While exemplary refrigeration purification and recovery apparatus comprising a preferred embodiments of the present invention have been shown, it will be understood, of course, that the invention is not limited to those embodiments. Modification may be made by those skilled in the art, particularly in light of the foregoing teachings. For example, a positive displacement pump, or a combination of centrifugal compressor and positive displacement pump, might be substituted for the compressor of the described embodiments. It is, therefore, contemplated by the appended claims to cover any such modification which incorporates the essential features of this invention or which encompasses the spirit and scope of the invention.

Claims

1. A refrigerant recovery apparatus for removing refrigerant from a refrigeration unit comprising:

pump means for pumping refrigerant has:

first channel means for conducting refrigerant from a fluid circuit of the refrigeration unit to said pump means, said first channel means having an upstream end and a downstream end, said first channel means upstream end including coupling means for coupling said first channel means in fluid communication with a refrigeration unit fluid circuit, said first channel means downstream end connected to a suction side of said pump means:

second channel means for conducting fluid from a high pressure side of said pump means to a refrigerant storage container, said second channel means having an upstream end and a downstream end, said second channel means upstream end connected to a high-pressure side of said pump means, said second channel means downstream end including coupling means for coupling said second channel means in fluid communication with a refrigerant storage vessel:

vessel means for containing a fluid:

first vessel fluid communication path means for placing said vessel means in fluid communication with said first fluid channel means:

second vessel fluid communication path means for placing said vessel means in fluid communication with said second florid channel means:

first blocking means for selectively blocking said first fluid communication path means, said first blocking means having an open position in which fluid communication is established and a closed position in which fluid communication is not established;

second blocking means for selectively, blocking said second fluid communication path means, said second blocking means having an open position in which fluid communication is established and a closed position in which fluid communication is not established: and,

control means for opening and closing said first and second blocking means, said control means having a first mode in which said first blocking means is open and said second blocking means is closed and a second mode in which said first blocking means is closed and said second blocking means is open.
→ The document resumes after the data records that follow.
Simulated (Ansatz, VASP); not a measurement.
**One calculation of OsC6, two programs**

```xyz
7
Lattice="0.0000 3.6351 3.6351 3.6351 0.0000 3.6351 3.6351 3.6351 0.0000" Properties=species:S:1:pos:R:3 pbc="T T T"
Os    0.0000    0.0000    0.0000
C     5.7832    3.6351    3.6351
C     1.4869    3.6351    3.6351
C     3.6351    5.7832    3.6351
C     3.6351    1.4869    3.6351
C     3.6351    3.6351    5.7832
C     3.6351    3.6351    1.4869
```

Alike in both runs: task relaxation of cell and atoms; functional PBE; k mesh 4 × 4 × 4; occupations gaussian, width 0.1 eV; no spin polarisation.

2. A refrigerant recovery apparatus as in claim 1, further comprising:

pressure sensing means for sensing a pressure in said first channel means and generating a signal indicative of the pressure to said control means and said control means assumes said first mode when said signal is indicative of a pressure greater than a predetermined pressure and assumes said second mode when said signal is indicative of a pressure less than a predetermined pressure.

3. A refrigerant recovery apparatus as in claim 2, further comprising:

valve means within said second channel means for selectively placing said pump means in fluid communication with said refrigerant storage vessel, said valve means having an open position in which fluid communication is established and a closed, position in which fluid communication is not established.

4. A refrigerant recovery apparatus as in claim 3 in which said third valve means is a check valve.

5. A refrigerant recovery apparatus as in claim 3, further comprising:

said control means opens and closes said valve means placing said valve means in the open position when said control means is in said first mode and placing said valve means in the closed position when said control means is in said second mode.

6. A refrigerant recovery apparatus as in claim 5, in which said control means comprises a microprocessor and a solenoid.

7. A refrigerant recovery apparatus as in claim 1 in which said first vessel fluid communication path means and said second vessel fluid communication path means have a common fluid communication path means portion.

8. A refrigerant recovery apparatus as in claim 7 in which said first and second blocking means comprise a three port valve having two positions, a first position in which a first port is in fluid communication with a second port and not in fluid communication with a third port and a second position in which the first port is in fluid communication with the third port and not in fluid communication with the second port.

9. A refrigerant recovery apparatus as in claim 1, further comprising:

differential pressure sensing means for sensing a differential pressure between the suction side of said pump and the high pressure side of said pump and generating a signal indicative of the differential pressure to said control means and said control means assumes said first mode upon initiation of a recovery operation and, upon said signal becoming indicative of a differential pressure greater than a predetermined differential pressure, said controller assumes said second mode.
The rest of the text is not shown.